It is "unlikely" that the wall along the Southwest border of the United States will stretch "from sea to shining sea," Department of Homeland Security Secretary John F. Kelly said in a Senate hearing today.
Kelly is among several government officials who have now said that a "wall" across the entire border is not necessarily realistic. Instead the barrier will likely be some combination of wall, fencing, electronic surveillance and personnel, according to officials.
What the "wall" will look like -- including how tall and thick it will be -- is yet to be determined, Kelly said. It is "unlikely that we will build a wall or physical barrier from sea to shining sea," he continued, adding that he is "committed" to constructing a physical barrier wherever it is recommended.
Kelly said that President Donald Trump is aware of his plans to look "at every variation and theme" when drawing up plans for the wall.

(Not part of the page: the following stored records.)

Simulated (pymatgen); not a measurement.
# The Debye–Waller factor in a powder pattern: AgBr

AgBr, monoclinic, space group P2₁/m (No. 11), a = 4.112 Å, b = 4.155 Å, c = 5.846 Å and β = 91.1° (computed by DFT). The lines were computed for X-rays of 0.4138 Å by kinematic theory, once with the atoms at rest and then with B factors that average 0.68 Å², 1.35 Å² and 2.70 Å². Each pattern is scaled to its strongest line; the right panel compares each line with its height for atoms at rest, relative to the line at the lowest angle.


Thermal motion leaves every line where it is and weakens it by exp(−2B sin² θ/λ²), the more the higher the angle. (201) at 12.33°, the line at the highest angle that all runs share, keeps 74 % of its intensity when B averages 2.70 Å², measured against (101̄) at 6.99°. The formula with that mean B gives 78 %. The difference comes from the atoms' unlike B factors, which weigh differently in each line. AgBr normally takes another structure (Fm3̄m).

"I have a lot of elbow room," he said.
On Wednesday, Customs and Border Protection released its apprehension numbers for the month of March, which continue to show a sharp decline.
Apprehensions -- used as an indicator of illegal border crossings -- were down 63 percent on the Southwest border: from 33,316 in March 2016 to 12,193 this past March, according to CBP.
The number of people apprehended on the Southwest border last month was down from 18,754 in February and 31,577 in January. In 2016, United States Border Patrol apprehended 408,870 people along the Southwest border, compared to 331,333 in 2015 and 479,371 in 2014, according to CBP.
During Wednesday's hearing, Kelly said that the U.S. has "seen an amazing drop in the number of migrants coming out of Central America that are taking that terribly dangerous route" from their home countries.
Kelly added that the reduction "won't last unless we do something again to secure the border."
Later in the hearing, Kelly explored other reasons why he thinks that fewer people are crossing the southwest border into the U.S., which include improving economic conditions in migrants' home countries and rising prices charged by coyotes helping to smuggle people across the border.